Vignarajah, a former refugee from Sri Lanka, said she questioned if her family would be welcomed to America today “were we fleeing the ethnic and religious persecution that drove us from our home.”
In 2019, Trump set the refugee ceiling at 30,000 people. His first year in office, it was 45,000.
At the time, each determination was the lowest number of admissions a president had set since the refugee resettlement program started in the 1980s.
As of the end of 2019, about 79.5 million people had been forcibly displaced from their homes, or about 1% of the world’s population. Among those, 26 million were considered refugees, according to the United Nations High Commissioner for Refugees.

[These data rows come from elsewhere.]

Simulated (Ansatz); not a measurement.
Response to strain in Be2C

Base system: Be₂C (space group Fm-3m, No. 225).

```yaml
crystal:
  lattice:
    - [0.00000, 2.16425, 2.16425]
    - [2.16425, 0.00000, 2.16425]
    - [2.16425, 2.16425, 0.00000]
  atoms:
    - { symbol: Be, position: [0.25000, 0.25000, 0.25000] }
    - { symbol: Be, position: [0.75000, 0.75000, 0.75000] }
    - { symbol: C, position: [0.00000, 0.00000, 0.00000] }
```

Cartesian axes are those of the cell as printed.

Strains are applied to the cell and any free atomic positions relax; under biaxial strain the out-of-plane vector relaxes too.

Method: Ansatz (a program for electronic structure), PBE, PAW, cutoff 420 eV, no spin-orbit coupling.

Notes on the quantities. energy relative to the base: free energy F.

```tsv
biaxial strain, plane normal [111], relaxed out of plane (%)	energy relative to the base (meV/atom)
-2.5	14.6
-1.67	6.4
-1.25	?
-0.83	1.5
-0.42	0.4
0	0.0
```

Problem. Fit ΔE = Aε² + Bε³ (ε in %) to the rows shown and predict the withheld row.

The work of helping refugees find a home in America largely is done by faith-based organizations. Of the nine groups authorized by the U.S. government to resettle refugees, six claim a religious affiliation: LIRS, World Relief, the U.S. Conference of Catholic Bishops, Church World Service, HIAS (founded as the Hebrew Immigrant Aid Society) and Episcopal Migration Ministries.
Last week, LIRS leaders and 243 clergy in the Evangelical Lutheran Church in America sent a letter to Trump and Secretary of State Mike Pompeo expressing support for refugee resettlement and requesting the United States admit at least 95,000 refugees in fiscal year 2021.
That’s “a testimony to the Lutheran faith values to love our neighbor, accompany the vulnerable, and welcome the stranger,” according to the letter.
ELCA congregations have assisted refugees with housing, language, employment and social supports necessary for their integration into our communities since the 1980s, the letter said. But their ability to do so depends on the “moral leadership” of the government.
“As people of faith, we believe that we must honor the dignity of every human, regardless of national origin. We have a commitment to follow the teachings of Jesus and to uphold our nation’s tradition of protecting the persecuted,” the letter reads.